Standing on the paved concourse just in front of the old Market Theatre complex, a wave of elation washes over me. The wind flicks wisps of hair around my face. Pigeons scatter across the tarmac in front of me; a minibus trundles by. I twirl around to face my host, and the old building proudly bares it's chest to reveal it's status as Museum Africa. This is where it's all being happening; the launch of my new book: Memoirs For Kimya, the networks of creativity and all things bookish, and the energy of the literary arts infiltrating the Jozi CBD.
It's the end, now. Everything has been packed into the boots of our cars, and the backseats heave with some posters and flyers and layers of pink cloth that gave temporary flesh to the skeletons of steel tables. The azaan from the nearby Newtown mosque punctuates the calm air, spreading its sweet fragrance through the Newtown precinct. Calmness prevails. I have so much to be thankful for. To Him who renders me speechless by the Beauty that is revealed in my life.
Cars speed by on the highway within view; we're tucked away underneath the bustle of it all. I appreciate the variance: usually, I am one of those car's speeding between the North and the South on the upper levels of the highway networks, little realising the authentic value of spaces that lie beneath all that craziness. Spaces that wait to be reclaimed as the Real forces of life. Not drenched in hastiness, but rather quenched by contentment and a simple gratitude of the creative life of a city filled with history and activism; a celebration of life in every way.
And this, really, was the theme for this years Jozi Book Fair: the intention to reclaim authentic space in the city. When I met with the organisers for the last time yesterday, accolade was passed between us in a wholesome relay. A general happiness prevailed. And I know for certain that a shift in my consciousness has occurred. And I have remembered many things long forgotten in my choice to take the rollercoaster through my days. Stillness speaks :)
And there's more. Coincidence? You decide: About two weeks ago, I ordered a gift for myself. I knew at that point already, that it was a significant gift to present to myself. A gift of tranquility. A gift of seeking rest. In content, it may seem superficial compared to the symbolism in context. Let me explain...

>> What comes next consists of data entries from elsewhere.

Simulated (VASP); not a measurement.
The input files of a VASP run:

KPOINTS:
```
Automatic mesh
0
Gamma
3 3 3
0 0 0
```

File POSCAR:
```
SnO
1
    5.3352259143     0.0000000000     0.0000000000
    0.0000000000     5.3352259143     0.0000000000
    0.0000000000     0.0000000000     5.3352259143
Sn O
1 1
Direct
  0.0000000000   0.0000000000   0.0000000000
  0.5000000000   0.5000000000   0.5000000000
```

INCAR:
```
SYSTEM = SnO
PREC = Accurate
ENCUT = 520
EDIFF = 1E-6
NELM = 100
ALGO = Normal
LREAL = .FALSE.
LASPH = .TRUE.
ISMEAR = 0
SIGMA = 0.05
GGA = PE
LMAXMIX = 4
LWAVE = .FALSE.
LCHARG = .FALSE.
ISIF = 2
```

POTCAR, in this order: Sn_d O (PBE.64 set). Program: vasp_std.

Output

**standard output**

As a child of five, I remember visiting my mother's grandfather in Potgietersrus in the Limpopo Province. He was a tall man, as even his photo's confirm, and even more so to a tiny person as a toddler might be. He used to call me 'Sakeenah' instead of 'Shafinaaz'. I often asked my mom why he chose to do this, and she would say: He knows secrets that we have yet to learn. And she would smile when saying this. I thought it was meant to pacify me. But sakeenah means tranquility. I may have been the coolness of his eyes... :)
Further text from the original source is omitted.